Adoption is not Horror

You may have heard about a creepy new horror flick from Warner Bros. called Orphan. I’m not a fan of horror flicks in general, but this one seemed kind of dumb and insensitive. Really? An adopted child is going to be your psycho villain?

I’m not off the wall outraged at this. Just because Jason wears a hockey mask in Friday the 13th doesn’t mean hockey players should be up in arms. But still. When you take an innocent child, even worse an orphan, with no parents to love and protect them, and make that unprotected group the center of your evil plot line… well, that may not be evil itself, but it’s not doing orphans any good.

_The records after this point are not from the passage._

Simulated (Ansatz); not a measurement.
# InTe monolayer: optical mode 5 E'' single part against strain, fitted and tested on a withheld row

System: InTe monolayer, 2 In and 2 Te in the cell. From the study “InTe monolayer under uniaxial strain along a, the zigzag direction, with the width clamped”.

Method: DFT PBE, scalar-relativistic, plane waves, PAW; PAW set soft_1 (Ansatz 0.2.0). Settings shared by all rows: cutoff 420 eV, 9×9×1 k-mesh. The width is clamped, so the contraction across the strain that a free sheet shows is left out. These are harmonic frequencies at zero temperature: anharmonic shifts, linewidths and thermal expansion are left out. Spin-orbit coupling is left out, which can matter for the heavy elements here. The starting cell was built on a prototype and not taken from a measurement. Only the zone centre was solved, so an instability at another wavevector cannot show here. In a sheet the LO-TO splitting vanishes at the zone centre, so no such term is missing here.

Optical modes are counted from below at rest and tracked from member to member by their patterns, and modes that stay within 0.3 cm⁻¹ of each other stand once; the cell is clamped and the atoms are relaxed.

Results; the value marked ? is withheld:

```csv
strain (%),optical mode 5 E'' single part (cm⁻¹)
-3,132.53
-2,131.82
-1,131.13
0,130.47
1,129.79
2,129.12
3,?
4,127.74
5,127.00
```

Tom Davis is encouraging people to respond to this film with their own stories of how orphans have changed their lives. Stories to counter the creepy trailer where parents adopt a child only to discover how scary that kid can be and how their family becomes threatened from an adopted child (the movie’s tagline: “There’s something wrong with Esther”). I’m trying not to take that personally and realize it’s just a movie, but yikes. Sheesh, let’s promote some misconcpetions about adoption, shall we?

Tom launched the Orphans Deserve Better campaign where you can share your stories of how orphans have changed your life (like  this one from a mother of three). They have a much better tagline: “There’s something wrong with millions of children having no family.” I love that this is all about a positive response. Let’s not rag on Warner Bros. (I’ve yet to see the word boycott thrown around), instead let’s focus on the positive.

I love it. You can’t read anything I do online without realizing how Milo has changed my life. My favorite story might be the way Milo and Lexi go to sleep. They share a room and at first we thought they’d wake each other up and it’d be a horrible mess. But Milo actually goes to sleep better when Lexi stands at his crib and talks to him, the two laughing and giggling, sometimes shrieking, long after bedtime. It lasts half an hour, sometimes 45 minutes, and then the two drift off to sleep. The strict parent in me wants to step in and yell and tell them to go to sleep, but they do eventually, so I let it go. Milo seems to sleep better this way. The same thing is starting to happen in the morning when they wake up. I haven’t heard Milo crying in the morning for a few days now. Instead it’s all giggles. That’s awesome. (Right now Lexi is repeating “Eth-io-pia!” and Milo is laughing.)

And if you want further proof of how a child can change your life, look no further than the Palmer family, who uprooted their four children to move from Oklahoma to Uganda to finalize the adoption of the newest member of their family. They have an incredible story. Just recently they shared the tragic story of a child recently adopted by a Uganda family who soon died in a terrible accident. It’s a heart-breaking story. But beneath the pain and horror (there’s a real horror story for you) there is a measure of hope. That child, Jonathan, was loved. Even though his life was cut horribly short, he died with a family.